I opened the CD case, pulled out the cover, and started reading the lyrics before I listened to the actual CD. The graphics were very appealing, red everywhere (for luck, of course), and some fun and fashionable Chinese symbols. A friend told me that the character on the front actually did mean red; I give Larkin a bit of respect for using the real character, and not just one that looked neat and pretty, as tends to happen.
The music itself seems rather pedestrian, nothing too exciting or attention getting. There’s nothing here that I haven’t heard before, or heard in a more imaginative and entertaining way. Larkin has a soothing voice that she uses effectively, but I feel that the album is a little contrived, not nearly as true as it could be.
Before each song in the liner notes, Larkin writes a little introduction to acquaint the listener with her own particular state of mind and the experience she had that led to the creation of the song. These are definitely more interesting than the actual songs, and more direct.

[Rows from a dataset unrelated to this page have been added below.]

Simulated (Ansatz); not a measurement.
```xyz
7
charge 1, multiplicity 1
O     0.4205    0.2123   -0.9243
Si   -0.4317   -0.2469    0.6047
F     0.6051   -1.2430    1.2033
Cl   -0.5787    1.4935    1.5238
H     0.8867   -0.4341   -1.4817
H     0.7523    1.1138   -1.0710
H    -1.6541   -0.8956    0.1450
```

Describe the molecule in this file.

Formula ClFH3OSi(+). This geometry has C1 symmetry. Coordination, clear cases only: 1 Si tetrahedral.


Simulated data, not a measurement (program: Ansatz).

There are a few stand out songs on the disc, notably “Italian Shoes,” which achieves the right balance of breeziness and melancholy. “Too Bad” has Larkin sounding quite like Sarah McLachlan, crooning about lost love over a rare, backup-vocal chorus.
Overall it’s a pretty mellow CD, one that would probably do quite nicely in a coffeehouse. So, if you like coffee, and you have a house, you just might get a bit of play out of this disc.